A dummies definition:

Smart Cities use technology to make cities more livable, efficient and sustainable.

But wait – these goals have been the aim of city administrators form time immemorial. The only difference is the addition of “technology”, and the use of technology in very specific ways:

  1. Measuring things that matter in a way that allows for timely and rational decision making.
  2. Providing meaningful access to information for citizens and stakeholders.

The introduction of technology and data analytics in a smart city setting allows for the implementation and achievement of city goals in a more efficient and effective way. It allows for informed policies and programs leading to better infrastructure decision making based on a more accurate understanding of the city and its needs.

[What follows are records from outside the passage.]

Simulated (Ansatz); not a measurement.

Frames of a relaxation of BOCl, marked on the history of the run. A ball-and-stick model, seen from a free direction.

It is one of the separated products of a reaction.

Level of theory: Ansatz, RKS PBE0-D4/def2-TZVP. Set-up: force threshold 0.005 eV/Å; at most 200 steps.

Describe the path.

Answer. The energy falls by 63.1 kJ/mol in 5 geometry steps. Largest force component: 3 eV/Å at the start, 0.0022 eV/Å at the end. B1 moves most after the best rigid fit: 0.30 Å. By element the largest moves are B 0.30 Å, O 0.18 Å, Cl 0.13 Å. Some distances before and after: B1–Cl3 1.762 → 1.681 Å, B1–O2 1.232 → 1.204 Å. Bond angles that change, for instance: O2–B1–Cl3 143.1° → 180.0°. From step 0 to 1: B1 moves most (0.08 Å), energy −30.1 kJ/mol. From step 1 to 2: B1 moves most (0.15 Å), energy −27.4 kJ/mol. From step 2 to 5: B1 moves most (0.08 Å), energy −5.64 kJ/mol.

Technology and data analytics in smart cities can also allow for better monitoring of progress towards goals, and improved transparency and citizen engagement.

So Smart Cities are simply those that find ways to achieve their goals through the application of technology.

Except it’s not simple.

No single project has the necessary budget to implement enough smart city technology to achieve its own goals. Traditional project funding arrangements do not yield smart cities. They give “projects with cameras”. The city part of Smart City is the key. To achieve a smart city all projects and activities, large and small, need to have a city-wide focus. Where there is opportunity to extend a protect to further the technological goals of a city’s progress to smartness, these opportunities must be seized and exploited. This can generate significant organisational stress, as funding priorities are analysed. A playground that gives 100% fun may need to give 80% fun, and 20% smartness – a difficult pill for some to swallow; and 20% smart might not be enough for the boffins, so they have their own bitter pills. This internal stress requires strong policy and leadership if a smart city state is to be achieved, and “smartwashing” avoided.

Smartwashing, like greenwashing, and other washings, refers to “projects with cameras” being presented as achieving smart goals for political and grant funding reasons.

Leadership, understanding, and communication pave the way to rational decision making through adoption of appropriate technologies, leading us to a smart city.

The Evil Twin, a Cautionary Tale

Digital twinning in the context of asset management and smart cities refers to the creation of a digital replica of our heroes of physical infrastructure, such as buildings, transportation systems, or pumps, with the goal of simulating and analysing asset and system performance.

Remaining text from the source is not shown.